LONDON (Reuters) – Britain’s financial watchdog said it was working closely with HSBC and other agencies to make sure the bank was meeting conduct standards after allegations its Swiss unit helped hundreds of people to dodge tax.
In its first statement on the matter, the Financial Conduct Authority (FCA) said on Monday the allegations had served to reinforce the importance of firms operating with the right culture across all of their operations.
“The FCA is working closely with the firm and other agencies which have an interest in this matter to ensure that any questions this may raise in relation to any current practices and culture of HSBC are addressed,” the FCA said.

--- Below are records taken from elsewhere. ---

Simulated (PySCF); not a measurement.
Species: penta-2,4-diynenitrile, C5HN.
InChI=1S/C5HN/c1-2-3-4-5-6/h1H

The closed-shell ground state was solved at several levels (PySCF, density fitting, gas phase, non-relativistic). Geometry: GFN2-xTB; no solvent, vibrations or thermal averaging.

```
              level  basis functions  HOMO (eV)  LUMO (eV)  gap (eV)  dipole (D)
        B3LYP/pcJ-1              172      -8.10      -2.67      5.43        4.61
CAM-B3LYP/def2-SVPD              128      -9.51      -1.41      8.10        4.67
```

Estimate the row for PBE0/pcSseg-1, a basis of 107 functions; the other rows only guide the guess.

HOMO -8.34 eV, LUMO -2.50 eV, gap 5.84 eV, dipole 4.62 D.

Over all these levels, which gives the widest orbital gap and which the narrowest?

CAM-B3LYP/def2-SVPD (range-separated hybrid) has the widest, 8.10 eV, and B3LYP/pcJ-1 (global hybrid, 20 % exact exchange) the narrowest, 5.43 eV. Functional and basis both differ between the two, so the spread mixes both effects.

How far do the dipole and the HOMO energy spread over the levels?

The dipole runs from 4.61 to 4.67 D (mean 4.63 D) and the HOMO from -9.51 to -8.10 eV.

HSBC referred on Monday to its 4-page statement published last week which said it was cooperating with relevant authorities.
Europe’s biggest bank apologised to customers and investors on Sunday for past practices at its Swiss private bank.
Jon Cunliffe, deputy governor at the Bank of England, HSBC’s other main regulator in Britain, said on Friday the BoE may look into the tax allegations. Britain’s Serious Fraud Office said on Thursday it was open to discussing the allegations with British tax authority HMRC.
Parliament’s Treasury Select Committee are also taking an interest and will grill HSBC Chairman Douglas Flint and CEO Stuart Gulliver on Feb 25.